In fact, Gehry and his team spent all of 1998 talking with MIT researchers about their needs and crafting a design proposal to meet them. Then, over the next three years, they created more than 50 models and myriad computer renderings of the building, modifying the plan again and again based on input from MIT’s administrators and project management committee. The resulting building, whose construction began in 2000, has an intricate interior that suits many different functions. And despite the fact that its exterior was designed to impress on first glance, Brooks and other Stata residents say the interior is its most remarkable aspect.
Gehry’s Design Process
When Gehry first started talking with MIT researchers about their ideal office and lab spaces, it was difficult to get them to think outside the box (literally), Terman says. The researchers tended to describe their current offices as the ideal, instead of brainstorming about the best possible way to arrange their spaces according to use. Terman says researchers often responded to Gehry by saying, “I just need a desk about like this one and a bookshelf similar to this one,” forgetting that their current arrangements didn’t give them enough room to do such things as meet with colleagues or build machines that were taller than the average ceiling, let alone test-fly robots.
So Gehry next talked with MIT researchers about how they work together. He discovered that they highly value communal lab and lounge spaces, but at the same time, they like to keep their private offices private. They also value the flexibility to reorganize their surroundings as necessary.
Given these generalizations, Gehry formulated four design metaphors-specific, but not literal, architectural approaches-that might help shape the research spaces. He created and presented small models of these metaphors: a Japanese house, an orangutan village, a colonial mansion, and a prairie dog town. The Japanese and colonial houses were models of flexibility; their screens and perimeter spaces, respectively, could be reconfigured as needed. The orangutan and prairie dog metaphors maximized interaction while allowing for some privacy. In these models, faculty offices, like nests, were secluded either above or below common work areas.

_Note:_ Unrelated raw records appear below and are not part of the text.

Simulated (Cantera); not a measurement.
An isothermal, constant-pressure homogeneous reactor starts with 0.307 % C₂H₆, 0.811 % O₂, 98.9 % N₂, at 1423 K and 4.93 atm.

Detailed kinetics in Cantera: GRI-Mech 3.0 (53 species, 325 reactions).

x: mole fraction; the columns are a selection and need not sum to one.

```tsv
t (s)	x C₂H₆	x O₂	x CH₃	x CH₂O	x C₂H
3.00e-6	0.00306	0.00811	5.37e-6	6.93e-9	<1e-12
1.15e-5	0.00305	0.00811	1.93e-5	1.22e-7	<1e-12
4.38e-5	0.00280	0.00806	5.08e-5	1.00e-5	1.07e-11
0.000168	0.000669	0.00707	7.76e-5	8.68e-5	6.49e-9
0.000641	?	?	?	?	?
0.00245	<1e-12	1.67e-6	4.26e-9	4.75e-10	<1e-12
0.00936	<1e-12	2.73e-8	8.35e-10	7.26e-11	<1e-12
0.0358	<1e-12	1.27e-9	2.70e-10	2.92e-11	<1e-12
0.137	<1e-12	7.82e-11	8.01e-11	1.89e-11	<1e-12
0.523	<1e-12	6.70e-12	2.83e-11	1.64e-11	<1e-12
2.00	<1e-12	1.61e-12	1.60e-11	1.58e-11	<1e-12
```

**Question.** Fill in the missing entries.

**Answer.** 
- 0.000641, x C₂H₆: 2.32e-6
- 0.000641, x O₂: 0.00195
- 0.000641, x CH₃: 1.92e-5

At first, the metaphors really scared people, Brooks says. “People took them too literally,” he says. But the metaphors were simply “designed to whack us out of our complacency,” says Terman, who is also a senior lecturer in the EECS department. In the long run, they helped researchers hone their wants and needs into very specific requests by giving them something to react to.
Based on that input, Gehry and his team bucked MIT’s typical Infinite Corridorstyle arrangement and adopted a hub-and-spoke model for the research spaces. Now the Stata Center consists of clusters of two-level research neighborhoods-spokes-radiating from multilevel open areas-hubs-where elevators, rest rooms, lounges, and conference rooms are located. Each neighborhood spoke is organized with lab space in the center and private, one-size-fits-all offices around the edges. Every office is suitable for one faculty member, two staff members, or four graduate students, and each has a window that opens.
Outside of their neighborhoods, researchers can interact with people from other groups in the hub lounges. Perfect for relaxation, lunch, mingling, or even small-scale, informal seminars, these lounges, Terman says, are like “an intellectual singles bar. You’re out looking for action here, and it’s a real chance to do an intersect with people.” Conference rooms are nearby, and some lounges are adjacent to private reading rooms.
The research neighborhoods were organized to maximize collaboration. For example, the Laboratory for Information and Decision Systems (LIDS) and the Linguistics and Philosophy Department are located above and on some of the same floors as the Computer Science and Artificial Intelligence Lab’s language, learning, vision, and graphics research group. And on levels three through eight, corridors link these groups to the EECS department’s electrical engineers in Building 36. “For those of us working in learning, it will be particularly nice to be near the LIDS people,” says Leslie Kaelbling, who directs the language, learning, vision, and graphics efforts in the Computer Science and Artificial Intelligence Lab.
Connections between linguists and computer scientists also make sense, the researchers say. “For those of our linguistics graduates that do not become academic linguists, the main career path involves computer science,” says Alec Marantz, PhD ‘81, linguistics and philosophy department head. “We’re looking forward to rebuilding some of the ties with computer science that have loosened since the ’70s [when both groups were housed in Building 20], and we hope that cohabitation leads to new joint research projects on language and cognition.”
Questions of Cost
With such an enormous structure-particularly one designed to make a statement about its inhabitants-comes enormous cost, which raises questions about whether the building was a prudent use of MIT’s money at a time when its endowment is shrinking. Originally, administrators estimated they would spend about $95 million on the building, but this figure crept higher as more donors gave to the project. When public spaces were added to the plan in 1998, the budget was significantly expanded.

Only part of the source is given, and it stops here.